Football Christmas gifts, continued in no particular order:
90. Purchasing paraphernalia only a few hundred thousand people will ever understand. "Punt Bama Punt" bumper stickers. "I Need A Volunteer" t-shirts. Lame single-issue t-shirts for games with slogans like "NEUTER THE WOLFPACK" and "DERIDE THE TIDE" will surely flow from the hands of vendors to fans to Salvation Armies to wholesalers in Africa who then sell them to kids playing soccer in the streets of Luanda. We've started our own worthless collection with a "HONK IF YOU SACKED BRODIE" bumper sticker from last year, but hope one day to own something as glorious as the Joe Paterno drink tray Jay once had.
89. De'Cody Fagg, wide receiver, Florida State. "Fagg catches...Fagg scores!" "Fagg gets nailed!" "Fagg dances into the endzone!" The joy will never fade from this name--NEVER.
88. The traitorous guy selling score posters outside the stadium. Your best friend after a victory, selling instant verification of the ass-stomping your team just bestowed on the opposition; your worst enemy following a loss, a Benedict Arnold sitting atop a thousand replications of how much your team just sucked that he will sell and profit from.
87. Johnsonville Brats steaming hot off the grill. Ah, the smell of it...
86. The Vol Navy. Sure, they're the enemy. But just getting that many people in boats and not killing anyone represents the greatest feat of naval engineering since the evacuation of Dunkirk. And they do it six or seven times a year.
A feat of alcoholic engineering.
85. ATV commercials. For some reason, advertisers think college football fans like them. If we didn't already own three of the goddamn things, we'd think that, too.
84. Play action. One of the most sublime spaces in college football is the fatal space between a bamboozled defender and a streaking wideout who cannot and will not be caught running wild for a touchdown. Cue satisfying click of planning becoming reality in brain.
Thought we were running, right? That's so unfortunate.
83. The Gameday Plan. For under three hundred dollars, you can get all the distraction you'll ever need ever. It's cheaper than crack and twice as good...not that we know that empirically, mind you...
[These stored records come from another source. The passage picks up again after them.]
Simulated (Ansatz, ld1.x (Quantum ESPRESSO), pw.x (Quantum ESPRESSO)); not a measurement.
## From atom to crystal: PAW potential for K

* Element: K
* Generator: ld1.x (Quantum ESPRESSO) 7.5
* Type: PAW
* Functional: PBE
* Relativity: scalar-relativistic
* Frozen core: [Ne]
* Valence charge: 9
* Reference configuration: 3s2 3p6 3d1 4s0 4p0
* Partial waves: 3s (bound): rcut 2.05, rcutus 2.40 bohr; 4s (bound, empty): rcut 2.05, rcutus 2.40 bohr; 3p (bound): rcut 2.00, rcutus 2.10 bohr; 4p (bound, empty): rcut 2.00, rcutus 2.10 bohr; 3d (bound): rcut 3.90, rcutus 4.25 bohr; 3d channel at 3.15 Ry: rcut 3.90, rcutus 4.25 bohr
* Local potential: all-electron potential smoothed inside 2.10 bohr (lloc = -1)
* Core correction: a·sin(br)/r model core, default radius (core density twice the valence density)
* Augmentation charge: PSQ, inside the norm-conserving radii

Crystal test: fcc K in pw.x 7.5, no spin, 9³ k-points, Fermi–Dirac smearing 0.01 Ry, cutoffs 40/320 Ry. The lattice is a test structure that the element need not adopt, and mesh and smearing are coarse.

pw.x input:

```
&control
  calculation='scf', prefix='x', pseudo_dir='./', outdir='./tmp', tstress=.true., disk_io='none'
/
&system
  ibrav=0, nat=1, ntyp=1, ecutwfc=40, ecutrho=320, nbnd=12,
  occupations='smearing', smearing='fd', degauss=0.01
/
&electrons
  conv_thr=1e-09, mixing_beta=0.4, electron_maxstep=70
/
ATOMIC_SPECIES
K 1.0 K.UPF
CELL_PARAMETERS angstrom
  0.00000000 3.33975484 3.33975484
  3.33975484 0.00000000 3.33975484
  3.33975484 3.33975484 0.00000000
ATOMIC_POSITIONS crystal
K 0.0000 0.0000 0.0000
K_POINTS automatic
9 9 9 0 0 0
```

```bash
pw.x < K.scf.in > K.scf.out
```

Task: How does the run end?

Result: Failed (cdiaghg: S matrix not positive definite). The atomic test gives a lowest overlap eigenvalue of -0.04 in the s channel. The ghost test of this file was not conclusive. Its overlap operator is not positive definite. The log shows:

82. Calling someone at a very inappropriate hour to scream school motto into ear repeatedly. Tactic best employed by Cuddles Swindle, 1:30 a.m. E.S.T, October 15th, 2001, where "WAR EAGLE" was repeated six times in a row to an unconscious Orson Swindle over the phone.
81. Cocktails named after marginal players. See The "Cherryshinski" or "The Bear Bryant."